'The best books, reviewed with insight and charm, but without compromise.'
- author Jackie French

Thursday, 17 May 2018

Meet the Illustrator: Kathy Creamer

Describe your illustration style in ten words or less.
My style is varied, from colourful cartoon to semi realistic.

What items are an essential part of your creative space?
A daylight artist’s lamp, which is absolutely crucial, especially when working into the evenings. An endless supply of 2B pencils, a hardworking pencil sharpener and electric eraser, tubes of Windsor and Newton Artist’s Watercolour paints, and supplies of Fabriano Artistico hot press watercolour paper.  

Do you have a favourite artistic medium?
I love working with watercolour paint, even though it is one of the most difficult mediums to control. I love its transparency, the way it flows from the brush, and the happy accidents that sometimes add interesting textures and effects to the artwork in progress.

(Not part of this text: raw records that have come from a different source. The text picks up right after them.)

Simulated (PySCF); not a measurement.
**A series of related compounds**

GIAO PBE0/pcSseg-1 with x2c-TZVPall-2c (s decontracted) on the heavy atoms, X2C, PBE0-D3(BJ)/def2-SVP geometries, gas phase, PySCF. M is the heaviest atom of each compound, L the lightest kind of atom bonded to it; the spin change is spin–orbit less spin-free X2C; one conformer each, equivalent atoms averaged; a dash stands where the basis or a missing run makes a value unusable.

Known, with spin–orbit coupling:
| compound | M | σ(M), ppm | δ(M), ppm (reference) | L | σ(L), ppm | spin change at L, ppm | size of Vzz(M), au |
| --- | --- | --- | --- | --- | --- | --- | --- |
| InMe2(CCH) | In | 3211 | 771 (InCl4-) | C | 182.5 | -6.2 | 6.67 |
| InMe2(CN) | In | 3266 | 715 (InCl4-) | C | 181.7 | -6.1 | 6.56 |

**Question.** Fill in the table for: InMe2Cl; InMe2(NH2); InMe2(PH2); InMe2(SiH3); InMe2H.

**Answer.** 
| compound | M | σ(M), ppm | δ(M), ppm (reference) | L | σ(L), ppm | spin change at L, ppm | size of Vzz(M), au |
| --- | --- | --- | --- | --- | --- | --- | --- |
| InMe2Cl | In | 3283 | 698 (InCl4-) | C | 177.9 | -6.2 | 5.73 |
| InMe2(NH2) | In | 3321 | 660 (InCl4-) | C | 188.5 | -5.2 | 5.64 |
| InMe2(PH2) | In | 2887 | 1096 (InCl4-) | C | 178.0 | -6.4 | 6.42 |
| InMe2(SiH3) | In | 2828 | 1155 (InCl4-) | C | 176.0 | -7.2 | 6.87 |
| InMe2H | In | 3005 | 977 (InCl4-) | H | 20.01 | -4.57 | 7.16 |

Name three artists whose work inspires you.
Shirley Hughes, because of her sensitive representation of the state of childhood and family that most children can relate to, as well as parents and grandparents of those children. Her warm and inviting illustrations give young children a sense of stability, comfort and kindness in today’s uncertain world.

Jackie Morris, for her wild, wonderful and lyrical depiction of nature. Her flowing colours create such atmosphere within her paintings, causing the viewer to almost sense the warm wind against their skin and the cool drops of sunshine-filled rain.

Graeme Base, for his lively, colourful and inventive imagery of fantastical animals.


Which artistic period would you most like to visit and why?
I’d love to step back into 1848, at the time of the founding of the Pre-Raphaelite Brotherhood. I would visit and observe the founding members of the Pre-Raphaelites - William Holman Hunt, John Everett Millais and Dante Gabriel Rossetti - as they created their exquisitely rich and colourful narrative artworks. Millais strove to produce the truth of nature in his paintings and often worked outdoors in all weather in order to capture that special light of day on his canvas. I have never used oil paints and would love to learn from a true master like Millais: to observe how he created the beautiful rainbow sky in The Blind Girl (1855), and the cold, glassy water slowly weighing down the voluminous dress and petticoats of the drowning, dying Ophelia(1852).


Who or what inspired you to become an illustrator?
My husband, but mostly my children, who always wanted me to create picturebook stories just for them.

Can you share a photo of your creative work space or part of the area where you work most often? Talk us through it.
When I first began my illustrative journey I worked on a battered old A3 drawing board propped up on a wobbly kitchen table. Things have improved since those days and I now have my own room crammed with books, paints, pencils, inks, a plan chest and two professional drafting tables, one A1 and the other A0.  I like to work in front of a window so there is plenty of natural light and I can look out over the garden area. I usually start work at 10am each day, after I’ve blitzed the housework and walked the dogs, and then, if I have a deadline to meet, I will work until 10 or 11pm. If I’m running short on time, then I’ll work right through the night. Chocolate and coffee breaks are frequent!


What is your favourite part of the illustration process?
Definitely creating the storyboard and the first draft layout of the dummy book. This is when the ‘cooking’ begins, and I can try out all sorts of different ingredients with the story pacing in order to entice the reader to relish both words and pictures. I sometimes like to add extra spice and depth of flavour to the main story by having a separate little visual narrative running along in the background.

What advice would you give to an aspiring illustrator?
Study the creative work of your favourite illustrators. Look at how they use line, tone, texture and colour, examine the way they create movement and how they exploit white space. Keep a sketchbook and draw in it every day. Experiment and be adventurous, push those boundaries. Send your work out regularly to publishers and agents. Grow a thick skin. Enter competitions. Get a website. Believe in yourself! Never give up!


After having several picture books and a school reading series published by Oxford University Press, Kathy decided to study Children’s Illustration and Literature at university. She gained a BA Honours and a Masters Degree, and then emigrated to Australia, where she recently opened a children’s picture book publishing house with her husband.